Orchestrator
Central coordinator for conversation processing
Orchestrator Service Documentation #
Overview #
The Orchestrator Service is the central coordinator for conversation processing. It manages the entire lifecycle of user interactions, from receiving messages to generating responses, handling escalations, and managing conversation state.
Architecture #
The service follows a modular architecture with specialized modules for different concerns:
- Agent Routing - Agent assignment and availability
- Plan Creation - Determines execution path (playbook, document retrieval, or human escalation)
- Document Retrieval - Vector-based document search and Q&A
- Playbook Execution - AI response generation with playbook context
- Conversation Management - Lifecycle operations (title generation, resolution detection, inactivity)
- Message Processing - Message handling and state updates
- Ender Management - Conversation flow and satisfaction detection
Main Process Flow: processConversation() #
Phase 1: Initial Validation and Locking #
Step 1.1 - Conversation Retrieval
- Fetch the conversation from database using conversation ID and organization ID
- If conversation not found → Exit early
- If conversation status is not "open" → Exit early (skip closed/resolved conversations)
Step 1.2 - Cooldown Check
- Check if conversation has an active cooldown (prevents duplicate processing)

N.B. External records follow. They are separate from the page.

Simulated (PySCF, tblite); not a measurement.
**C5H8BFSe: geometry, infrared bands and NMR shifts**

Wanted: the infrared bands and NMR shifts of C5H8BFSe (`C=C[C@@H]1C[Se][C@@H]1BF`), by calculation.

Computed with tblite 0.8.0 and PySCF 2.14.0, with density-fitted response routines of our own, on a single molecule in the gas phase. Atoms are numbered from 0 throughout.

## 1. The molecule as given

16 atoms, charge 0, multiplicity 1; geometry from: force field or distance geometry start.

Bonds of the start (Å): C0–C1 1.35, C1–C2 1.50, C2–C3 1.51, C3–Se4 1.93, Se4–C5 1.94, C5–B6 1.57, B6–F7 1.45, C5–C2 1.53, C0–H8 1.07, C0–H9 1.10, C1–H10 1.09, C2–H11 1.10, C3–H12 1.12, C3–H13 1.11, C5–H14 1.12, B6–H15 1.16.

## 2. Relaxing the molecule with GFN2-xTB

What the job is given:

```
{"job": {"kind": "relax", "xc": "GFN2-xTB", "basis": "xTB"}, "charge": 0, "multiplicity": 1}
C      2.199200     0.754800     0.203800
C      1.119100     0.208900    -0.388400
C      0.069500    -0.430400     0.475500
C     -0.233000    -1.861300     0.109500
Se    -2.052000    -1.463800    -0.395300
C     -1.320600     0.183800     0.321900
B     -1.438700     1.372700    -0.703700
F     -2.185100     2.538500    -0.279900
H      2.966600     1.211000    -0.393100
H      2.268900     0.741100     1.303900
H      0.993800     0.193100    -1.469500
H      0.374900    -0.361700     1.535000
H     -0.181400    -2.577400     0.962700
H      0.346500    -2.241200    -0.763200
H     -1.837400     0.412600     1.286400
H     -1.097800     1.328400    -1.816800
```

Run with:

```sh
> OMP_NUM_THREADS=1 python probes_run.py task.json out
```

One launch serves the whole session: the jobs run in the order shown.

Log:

- If cooldown is active and not expired → Exit early
- Calculate remaining cooldown time for logging
Step 1.3 - Processing Lock
- IMMEDIATELY set a 30-second cooldown on the conversation
- Mark conversation as
needs_processing: false - This prevents race conditions where multiple workers might process the same conversation
- Lock is set BEFORE any processing begins
Phase 2: Agent Assignment #
Step 2.1 - Check Existing Agent
- If conversation already has an agent assigned → Use existing agent
- If no agent assigned → Proceed to routing
Step 2.2 - Agent Routing (if needed)
- Search for available agents in order:
- Organization-specific agents that are enabled
- System-level agents (fallback)
- If agent found → Assign to conversation
- If no agents available → Handle no-agent scenario
Step 2.3 - No Agent Handling (fallback)
- Send apologetic message to user about connecting with human representative
- Update conversation status to "pending-human"
- Exit processing
Phase 3: Message Collection #
Step 3.1 - Gather Unprocessed Messages
- Retrieve last 20 messages from conversation
- Identify the last AI message in the conversation
- Find all human messages that came AFTER the last AI message
- These are the "unprocessed" messages that need responses
Step 3.2 - Message Combination
- Combine all unprocessed user messages into single context string
- If no unprocessed messages → Exit (nothing to process)
Step 3.3 - Context Retrieval
- Get last 20 messages for full conversation context
- This provides history for AI to generate contextual responses
Phase 4: Planning and Routing #
Step 4.1 - Human Escalation Check
- Analyze user message for human assistance patterns:
- "speak/talk to human/person/agent"
- "transfer me"
- "real person"
- "customer service"
- If detected → Route to human escalation playbook
Step 4.2 - Document Retrieval Check
- Look for question patterns suggesting documentation needs:
- "how do/can/to"
- "what is/are/does"
- "explain"
- "documentation/guide/tutorial"
- Perform quick vector search for relevant documents
- If high-relevance documents found (similarity > 0.7) → Use document Q&A path
Step 4.3 - Playbook Selection
- If conversation has existing playbook → Use it
- If no playbook → Look for active "welcome" playbook
- Create orchestration plan with selected path and parameters
Phase 5: Execution #
Step 5.1 - Document Q&A Path (if selected)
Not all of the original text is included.